Code is very simple as I'm using the pingouin package:

import pandas as pd
import pingouin as pg
df = pd.read_csv("CCLE Proteomics.csv", index_col=0, header=0)
df_corr = df.rcorr(stars=False)
print(df_corr)

Attempting to run this code returns:

ValueError: x and y must have length at least 2.

Pingouin uses Scipy pearsonr to do the calculations, and using pearsonr without Pingouin returns the same error.

I've also tried using a dummy dataset (5x7 dataframe of random numbers) which works fine when it doesn't include any null values, but returns the same error if null values exist within the dataframe. Based on this I believe the null values in my dataset are causing the issue - unfortunately the data is spotty enough that removing ALL rows/columns containing a null value leaves me with no rows/columns left, and in the dummy data set even one NaN value is enough to throw the error. As rcorr removes NaN values before feeding in to pearsonr, I believe it's dropping all my datapoints and having nothing left to feed in.

df.corr can calculate my r-values just fine, but I'm in need of a method to calculate p-values for this dataset as well, as we expect a significant number of these correlations to be insignificant.

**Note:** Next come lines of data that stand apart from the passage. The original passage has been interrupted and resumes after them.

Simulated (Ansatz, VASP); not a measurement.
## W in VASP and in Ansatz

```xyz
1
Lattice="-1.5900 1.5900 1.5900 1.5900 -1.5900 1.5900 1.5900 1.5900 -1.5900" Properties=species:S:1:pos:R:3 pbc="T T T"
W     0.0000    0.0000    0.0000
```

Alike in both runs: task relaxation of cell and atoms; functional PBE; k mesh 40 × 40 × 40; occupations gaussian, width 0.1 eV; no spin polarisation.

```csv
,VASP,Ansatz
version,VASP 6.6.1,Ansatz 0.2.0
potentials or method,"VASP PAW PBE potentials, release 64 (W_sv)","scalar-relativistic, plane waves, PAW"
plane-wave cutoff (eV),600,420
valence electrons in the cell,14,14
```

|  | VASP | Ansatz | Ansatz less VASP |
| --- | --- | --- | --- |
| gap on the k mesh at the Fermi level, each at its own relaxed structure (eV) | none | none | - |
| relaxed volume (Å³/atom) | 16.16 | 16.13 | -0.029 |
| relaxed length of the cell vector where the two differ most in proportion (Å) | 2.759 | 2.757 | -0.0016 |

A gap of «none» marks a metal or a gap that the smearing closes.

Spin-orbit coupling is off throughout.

Is there a way I can drop/mask NaN values within my dataset without dropping entire rows/columns? Is there a way to run pearsonr that behaves similarly to spearmanr with (nan_policy:'omit')? Am I off base and it's not the NaN values that are the issue here?

Upvotes: 1

Views: 295

Answers (1)

Matt Haberland
Matt Haberland

Reputation: 3873

I can't say what Pingouin is doing because I'm not certain what function you're using. (pairwise_corr?) In any case, here's how you can do this with SciPy directly, although it requires the use of a private decorator.

Properly configured, _axis_nan_policy_factory returns a decorator that adds axis, nan_policy, keepdims, and masked array support to reducing functions. Here is how it can be applied to scipy.stats.pearsonr:

import numpy as np
from scipy import stats
# This works in SciPy 1.11.x. That said, direct use of private functions is not
# supported, and private APIs may change without notice.
from scipy.stats._axis_nan_policy import _axis_nan_policy_factory

# Add axis/nan_policy support to stats.pearsonr
pearsonr = _axis_nan_policy_factory(lambda *res: tuple(res), n_samples=2, 
                                    too_small=1, paired=True)(stats.pearsonr)

# Generate random data
rng = np.random.default_rng(4534645763457)
m, n = 5, 7
x = rng.random(size=(m, n))
y = rng.random(size=(m, n))

# Compute correlation coefficients for corresponding rows in one vectorized call
res = pearsonr(x, y, axis=-1)

# Loop over rows manually
ref = np.zeros((2, m))
for i, samples in enumerate(zip(x, y)):
  ref[:, i] = stats.pearsonr(*samples)

# Compare the results
np.testing.assert_allclose(res, ref)

In the example above, we computed the statistic and pvalue of corresponding rows of x and y. However, you want to perform the test on pairwise combinations of rows. (I'm assuming rows, but this can be adjusted for columns). To do this, we can use standard NumPy broadcasting rules (rather than the ad hoc rule used in spearmanr).

x1 = np.expand_dims(x, 0)
x1.shape  # (1, 5, 7)
x2 = np.expand_dims(x, 1)
x2.shape  # (5, 1, 7)

statistic, pvalue = pearsonr(x1, x2, axis=-1)
# statistic and p-value are for each pair
statistic.shape  # (5, 5)
pvalue.shape  # (5, 5)

Using nan_policy='omit', you can perform the calculation with NaNs omitted:

x[1, 3] = np.nan  # add a NaN in row 1
x1 = np.expand_dims(x, 0)
x2 = np.expand_dims(x, 1)
statistic2, pvalue2 = pearsonr(x1, x2, axis=-1, nan_policy='omit')

# Confirm that the NaNs are not propagated to the result
np.all(np.isfinite(statistic))
np.all(np.isfinite(pvalue))

# statistic (and p-value) will not agree with previous result in tests
# involving row 2 (except row 2 vs row 2)
statistic2 == statistic
# array([[ True, False,  True,  True,  True],
#        [False,  True, False, False, False],
#        [ True, False,  True,  True,  True],
#        [ True, False,  True,  True,  True],
#        [ True, False,  True,  True,  True]])

The fact that spearmanr has ad hoc support for 2D arrays and axis is all that is preventing us from applying this functionality to the correlation functions in SciPy. If you would like to see this functionality added to SciPy, please leave your thoughts in scipy/scipy#9307.